That'll be me then.
Well we did actually get through but for some reason the system only recognised one out of three registration numbers, even though they're the same as last years.
Then there was the possibility of working there which didn't happen. We entered competitions but I'm very pleased for all the people who won the numerous competitions for tickets (Gnash ... no really, I am, because most of them had only been to V and Reading or Leeds festivals before).
I finally got the message. I'm not meant to be there this year!
With hindsight I will know why not. There comes a stage when sayings like "Stop trying to flog a dead horse" remind me that if something is not happening, it isn't meant to be.
It was harsh on Monday watching my van, full of happy campers, heading off on an adventure without me. And I'm undecided about whether I will be able to watch any online* or TV coverage without a deep sense of loss bubbling in my stomach.
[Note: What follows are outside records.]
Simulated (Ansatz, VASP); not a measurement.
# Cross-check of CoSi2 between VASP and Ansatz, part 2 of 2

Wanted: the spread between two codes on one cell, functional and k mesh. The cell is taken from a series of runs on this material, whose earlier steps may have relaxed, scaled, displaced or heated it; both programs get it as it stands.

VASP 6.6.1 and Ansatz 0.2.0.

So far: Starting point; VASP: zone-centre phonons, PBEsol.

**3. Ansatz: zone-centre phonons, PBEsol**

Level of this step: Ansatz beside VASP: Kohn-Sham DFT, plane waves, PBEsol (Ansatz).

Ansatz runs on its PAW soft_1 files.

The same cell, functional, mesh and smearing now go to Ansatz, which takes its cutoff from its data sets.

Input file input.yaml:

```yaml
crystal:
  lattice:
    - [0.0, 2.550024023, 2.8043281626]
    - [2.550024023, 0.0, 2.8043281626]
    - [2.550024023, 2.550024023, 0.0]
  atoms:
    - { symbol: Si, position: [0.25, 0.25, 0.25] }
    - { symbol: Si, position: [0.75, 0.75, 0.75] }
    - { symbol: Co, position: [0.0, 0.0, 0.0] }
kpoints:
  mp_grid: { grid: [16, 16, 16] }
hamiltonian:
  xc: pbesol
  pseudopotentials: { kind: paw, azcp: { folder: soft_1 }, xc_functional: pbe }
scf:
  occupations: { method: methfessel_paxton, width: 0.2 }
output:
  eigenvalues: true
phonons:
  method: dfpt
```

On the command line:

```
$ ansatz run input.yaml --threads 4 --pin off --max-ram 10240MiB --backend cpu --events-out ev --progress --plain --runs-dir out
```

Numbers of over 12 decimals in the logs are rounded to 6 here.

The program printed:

It's the united-in-happiness atmosphere isn't it? That's what I'm already missing. That's what people who have never been don't understand. And yes I've met some people who have been to the festival in the past and didn't like it but thousands of people do. Even the muddy years created fond memories of coping and laughing together in adversity.
It's an intense experience.
The festival and the site feeds the highest of highs and the lowest of lows that can not be shrugged off as booze and drugs induced. Ask any child whether they enjoyed themselves and they will have a very definite answer.
Not many people answer "It was alright". (OK that's enough of how bloomin wonderful it is! ed)
How to survive the next few days? Well I've tried looking at people's pics of the queues to get in (which look awful) but that didn't help, because it's worth the journey.
I've told myself I'm pleased for them all, and I am. I'm glad they have a sunshine forecast for a change. I've done the: "You're lucky you've been at all" bit and remembering that it's a small dot in the year. A spec in the grand scheme of the world. But if you too have experienced Pilton during festival week you will understand - right now it aches.
So while all the magazines have been publishing guides to surviving festivals, I would like to share my plans for surviving not getting a ticket to a festival:
Between Thursday and Monday:
I've filled my diary with work, a good cause and friends who, coincidentally, were also there last year.
I shall savour a shower everyday.
Wear a fresh outfit or two each day.
Drink loads of cold tap water.
Appreciate every visit to a clean, plumbed toilet with toilet paper (and make the most of the running water to wash my hands afterwards).
Eat only fresh food that would go off without refridgeration. (No canned food or fast food).
Watch the England match on Sunday, where I know I will have a good view of the screen.
Text and call frequently - taking advantage of the chance to recharge my phone and appreciate the unjammed network.
Watch the new Gorillaz video for "On Melancholy Hill".
Enjoy every night's sleep I have in a bed.
And I'm visualising I'm there next year with everyone, either as a punter or working. But I'm there! See you there.